Entire Section

  • D.1 Financial reporting

    • Principle

      The board should present a balanced, clear and comprehensible assessment of the company’s performance, position and prospects.

    • Code Provisions

      • D.1.1

        Management should provide sufficient explanation and information to the board to enable it to make an informed assessment of financial and other information put before it for approval.

      • D.1.2

        Management should provide all members of the board with monthly updates giving a balanced and understandable assessment of the issuer’s performance, position and prospects in sufficient detail to enable the board as a whole and each director to discharge their duties under rule 5.01 and Chapter 17.

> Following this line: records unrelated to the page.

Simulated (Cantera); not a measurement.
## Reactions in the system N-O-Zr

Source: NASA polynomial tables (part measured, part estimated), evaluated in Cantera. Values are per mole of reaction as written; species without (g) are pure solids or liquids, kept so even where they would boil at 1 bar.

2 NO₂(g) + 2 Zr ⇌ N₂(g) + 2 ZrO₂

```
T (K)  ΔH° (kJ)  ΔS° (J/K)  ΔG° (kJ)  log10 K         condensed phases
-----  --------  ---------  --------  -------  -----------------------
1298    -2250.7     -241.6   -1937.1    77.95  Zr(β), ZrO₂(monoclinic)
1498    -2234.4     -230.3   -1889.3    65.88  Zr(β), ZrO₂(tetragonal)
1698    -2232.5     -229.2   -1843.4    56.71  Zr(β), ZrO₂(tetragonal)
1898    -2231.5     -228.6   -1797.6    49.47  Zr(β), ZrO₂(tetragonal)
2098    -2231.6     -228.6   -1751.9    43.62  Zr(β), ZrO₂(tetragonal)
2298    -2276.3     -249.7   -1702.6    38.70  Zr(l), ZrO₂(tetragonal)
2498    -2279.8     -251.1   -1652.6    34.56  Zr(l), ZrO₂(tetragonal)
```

        Note:  The information provided may include background or explanatory information relating to matters to be brought before the board, copies of disclosure documents, budgets, forecasts and monthly and other relevant internal financial statements such as monthly management accounts and management updates. For budgets, any material variance between the projections and actual results should also be disclosed and explained.


      • D.1.3

        The directors should acknowledge in the Corporate Governance Report their responsibility for preparing the accounts. There should be a statement by the auditors about their reporting responsibilities in the auditors’ report on the financial statements. Unless it is inappropriate to assume that the company will continue in business, the directors should prepare the accounts on a going concern basis, with supporting assumptions or qualifications as necessary. Where the directors are aware of material uncertainties relating to events or conditions that may cast significant doubt on the issuer’s ability to continue as a going concern, they should be clearly and prominently disclosed and discussed at length in the Corporate Governance Report. The Corporate Governance Report should contain sufficient information for investors to understand the severity and significance of matters. To a reasonable and appropriate extent, the issuer may refer to other parts of the annual report. These references should be clear and unambiguous, and the Corporate Governance Report should not contain only a cross-reference without any discussion of the matter.

      • D.1.4

        The board should present a balanced, clear and understandable assessment in annual and interim reports and other financial disclosures required by the GEM Listing Rules. It should also do so for reports to regulators and information disclosed under statutory requirements.